Have you experienced when everything life could throw at you at one time with minimum direction and almost no rules?
Those startup days?
We sleep peaceably in our beds at night only because rough men stand ready to do violence on our behalf. — Unknown
Everyone has events that shape the rest of their lives. This was one of mine.
In the early 1970s, the U.S. was fully engaged in the war in Vietnam. Most of the fighter planes used to support the war were based in Thailand, or from aircraft carriers (or for some B-52 bombers, in Guam.)
It would be decades before I would realize I had an unfair advantage.
I had grown up in a home where I learned how to live in chaos and bring some order to my small corner of it.
For me, a war zone was the first time all those skills of shutting out everything (except what was important for survival) came in handy. But the temptations in Thailand for a teenager were overwhelming: cheap sex, cheap drugs (a pound of Thai marijuana for twenty dollars, heroin from the Golden Triangle that was so pure it was smoked, alcohol cheaper than soda.) I saw friends partying with substances in quantities that left some of them pretty badly damaged.
At a relatively young age, I learned the price of indulgence and the value of moderation.
But I was really happy. What a great job — you work hard, party hard, get more responsibility, and every once in awhile get to climb into fighter plane cockpits and turn them on. What could be better?
One fine May day, on one of my infrequent trips to the flight line (I usually had to be dragged since it was really hot outside the air-conditioned shop), I noticed a few crew chiefs huddled around an empty aircraft spot next to the plane I was working on. Typically there would have been another of the A-7s parked there. I didn’t think much of it as I was crawling over our plane trying to help troubleshoot some busted wiring. But I started noticing more and more vans stop by with other pilots and other technicians — some to talk to the crew chief, others just to stop and stare at the empty spot where a plane should have been parked.

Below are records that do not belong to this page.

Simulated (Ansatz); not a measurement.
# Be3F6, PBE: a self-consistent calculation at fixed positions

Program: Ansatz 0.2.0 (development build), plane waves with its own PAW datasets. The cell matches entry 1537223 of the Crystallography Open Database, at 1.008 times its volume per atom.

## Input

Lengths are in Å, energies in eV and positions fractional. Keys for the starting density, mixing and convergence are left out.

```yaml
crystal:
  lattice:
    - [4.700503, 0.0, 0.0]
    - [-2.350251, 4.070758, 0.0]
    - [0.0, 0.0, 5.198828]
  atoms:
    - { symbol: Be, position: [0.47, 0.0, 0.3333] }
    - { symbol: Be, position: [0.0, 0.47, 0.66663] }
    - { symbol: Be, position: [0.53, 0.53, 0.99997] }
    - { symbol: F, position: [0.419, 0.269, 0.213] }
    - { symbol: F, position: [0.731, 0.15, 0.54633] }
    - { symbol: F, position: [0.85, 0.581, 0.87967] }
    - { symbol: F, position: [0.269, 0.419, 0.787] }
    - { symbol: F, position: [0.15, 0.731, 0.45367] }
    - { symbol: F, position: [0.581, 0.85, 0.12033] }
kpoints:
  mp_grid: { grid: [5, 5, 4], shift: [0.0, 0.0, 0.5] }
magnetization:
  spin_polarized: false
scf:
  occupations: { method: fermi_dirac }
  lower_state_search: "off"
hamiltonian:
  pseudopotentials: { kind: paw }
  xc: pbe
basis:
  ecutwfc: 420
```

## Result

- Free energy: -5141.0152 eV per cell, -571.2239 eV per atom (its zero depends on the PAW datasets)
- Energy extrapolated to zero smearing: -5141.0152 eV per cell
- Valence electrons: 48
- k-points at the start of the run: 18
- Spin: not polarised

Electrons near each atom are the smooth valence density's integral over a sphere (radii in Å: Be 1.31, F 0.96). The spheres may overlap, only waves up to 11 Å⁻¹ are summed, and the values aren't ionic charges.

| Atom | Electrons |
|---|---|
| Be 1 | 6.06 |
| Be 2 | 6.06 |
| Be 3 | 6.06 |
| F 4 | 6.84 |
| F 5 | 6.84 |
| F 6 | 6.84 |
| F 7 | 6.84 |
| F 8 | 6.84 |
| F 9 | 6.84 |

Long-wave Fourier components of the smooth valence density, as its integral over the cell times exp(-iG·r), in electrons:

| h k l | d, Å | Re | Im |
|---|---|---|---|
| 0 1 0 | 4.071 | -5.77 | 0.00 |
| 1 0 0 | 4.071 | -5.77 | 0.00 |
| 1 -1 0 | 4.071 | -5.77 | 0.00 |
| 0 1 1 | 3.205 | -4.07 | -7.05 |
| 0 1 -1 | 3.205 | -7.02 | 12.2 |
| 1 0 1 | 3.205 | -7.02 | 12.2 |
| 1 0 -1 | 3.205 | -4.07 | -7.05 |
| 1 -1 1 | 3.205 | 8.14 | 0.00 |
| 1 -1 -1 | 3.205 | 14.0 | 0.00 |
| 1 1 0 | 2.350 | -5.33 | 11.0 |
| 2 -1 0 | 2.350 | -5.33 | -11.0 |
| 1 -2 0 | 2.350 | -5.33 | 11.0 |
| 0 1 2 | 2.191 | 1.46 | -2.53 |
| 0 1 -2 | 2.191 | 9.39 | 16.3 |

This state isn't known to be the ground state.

I hung back until one of my fellow techs said, “Let’s go find out what the party is about.”
We walked over and quickly found out it wasn’t a party – it was more like a funeral.
The A-7 had been shot down over Cambodia. And as we found out later, the pilot wasn’t ever coming home.
An Empty Place on the Flight Line
While we were living the good life in Thailand, the Army and Marines were pounding the jungle every day in Vietnam. Some of them saw death up close. Some 58,000 didn’t come back — their average age was 22.
Everyone shook their heads about how sad. I heard later from “old-timers” who had come back for multiple tours, “Oh, this is nothing you should have been here in…” and they’d insert whatever year they had been around when some days multiple planes failed to return. During the Vietnam War, about 9,000 aircraft and helicopters were destroyed. Thousands of pilots and crews were killed.
It’s Not a Game
I still remember that exact moment — standing in the bright sun where a plane should be, with the ever present smell of jet fuel, hearing the engines of various planes taxiing and taking off with the roar and then distant rumble of full afterburners — when all of a sudden, all the noise and smells seemed to stop, like someone had suddenly turned off a switch.
And there I had a flash of realization and woke up to where I was.
I suddenly and clearly understood this wasn’t a game. This wasn’t just a big party.
We were engaged in killing other people and they were equally intent on killing us.
I turned and looked at the pilots with a growing sense of awe and fear and realized what their job — and ours — was.
Captain Jeremiah Costello and his A-7D was the last attack aircraft shot down in the Vietnam War. Less then 90 days later, the air war over Southeast Asia ended.
For the rest of my career when things got tough in a startup (being yelled at, working until I dropped, running out of money, being on both ends of stupid decisions, pushing people to their limits, etc.), I would vividly remember seeing that empty spot on the flight line. It put everything in perspective.
Startups are not easy. It takes all from you; but it can make you worthy of entrepreneurship.
Entrepreneurship is hard, but you can’t die.